Rep Emily Slosberg’s Sexual Assault Kit Tracking Bill Passes Final House Committee, Heads to the House Floor

It has been reported that HB 673, Gail’s Law, by Representative Emily Slosberg (D–Boca Raton) passed out of the House Judiciary Committee with unanimous, bipartisan support. Gail’s Law would require the Florida Department of Law Enforcement to create and maintain a statewide system for tracking sexual assault evidence kits from the point of collection through the criminal justice process. The tracking system would be accessible to survivors of sexual assault, giving them the option of opting-in for updates on the status of the evidence in their case. Currently, 30 states and Washington D.C. have implemented a statewide database for tracking sexual assault kits.

HB 673 is named Gail’s Law after Gail Gardner, an Orlando woman who is survivor of a vicious sexual assault in 1988 by an armed man who broke into her home and raped her at knifepoint. Despite courageously consenting to an invasive forensic exam, where a sexual assault evidence kit was collected, Gail had to wait nearly 30 years before her kit was tested. In November of last year, Orlando police finally identified Gail’s attacker as a man who was already in prison for another sexual assault. That man is accused of assaulting 15 other women in Florida, yet evidence that could have led to his conviction sat on a shelf for 33 years.

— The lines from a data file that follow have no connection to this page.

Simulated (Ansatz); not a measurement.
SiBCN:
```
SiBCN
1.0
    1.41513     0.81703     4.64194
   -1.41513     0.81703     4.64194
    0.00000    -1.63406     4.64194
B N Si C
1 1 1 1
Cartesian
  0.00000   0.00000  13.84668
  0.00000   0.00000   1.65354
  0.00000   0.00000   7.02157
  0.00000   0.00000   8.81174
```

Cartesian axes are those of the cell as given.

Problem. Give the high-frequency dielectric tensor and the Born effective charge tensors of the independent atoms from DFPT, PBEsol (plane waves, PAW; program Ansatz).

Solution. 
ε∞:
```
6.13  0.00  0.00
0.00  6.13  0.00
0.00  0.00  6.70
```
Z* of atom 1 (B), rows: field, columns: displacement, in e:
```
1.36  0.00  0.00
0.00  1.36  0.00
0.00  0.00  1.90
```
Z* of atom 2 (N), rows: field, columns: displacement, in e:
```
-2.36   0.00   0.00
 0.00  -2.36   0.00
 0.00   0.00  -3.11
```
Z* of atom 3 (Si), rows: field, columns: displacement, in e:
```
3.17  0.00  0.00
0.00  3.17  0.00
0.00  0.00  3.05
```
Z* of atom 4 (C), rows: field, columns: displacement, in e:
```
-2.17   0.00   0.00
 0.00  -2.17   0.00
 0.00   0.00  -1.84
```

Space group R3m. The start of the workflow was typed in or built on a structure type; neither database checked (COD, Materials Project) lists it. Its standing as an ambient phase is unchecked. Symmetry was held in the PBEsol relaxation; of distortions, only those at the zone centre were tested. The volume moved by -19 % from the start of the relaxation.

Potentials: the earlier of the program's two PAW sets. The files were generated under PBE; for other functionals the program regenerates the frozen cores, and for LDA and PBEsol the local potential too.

In response to Gail’s Law passing out of its final House committee, Representative Slosberg, the Co-Chair of the Florida Women’s Legislative Caucus, said, “I am absolutely elated that Gail’s Law has passed its final House committee with unanimous support in all three committee stops. There is no reason why we should be able to track a pizza more efficiently than we can track critical evidence in a sexual assault case. Gail’s Law will bring more accountability to the investigation of sexual assaults and eliminate the potential for evidence to go untested and for perpetrators to escape justice. I look forward to seeing Gail’s Law head to the House Floor for a final vote in the coming weeks and ask my colleagues to join me in supporting sexual assault survivors by passing this bill.”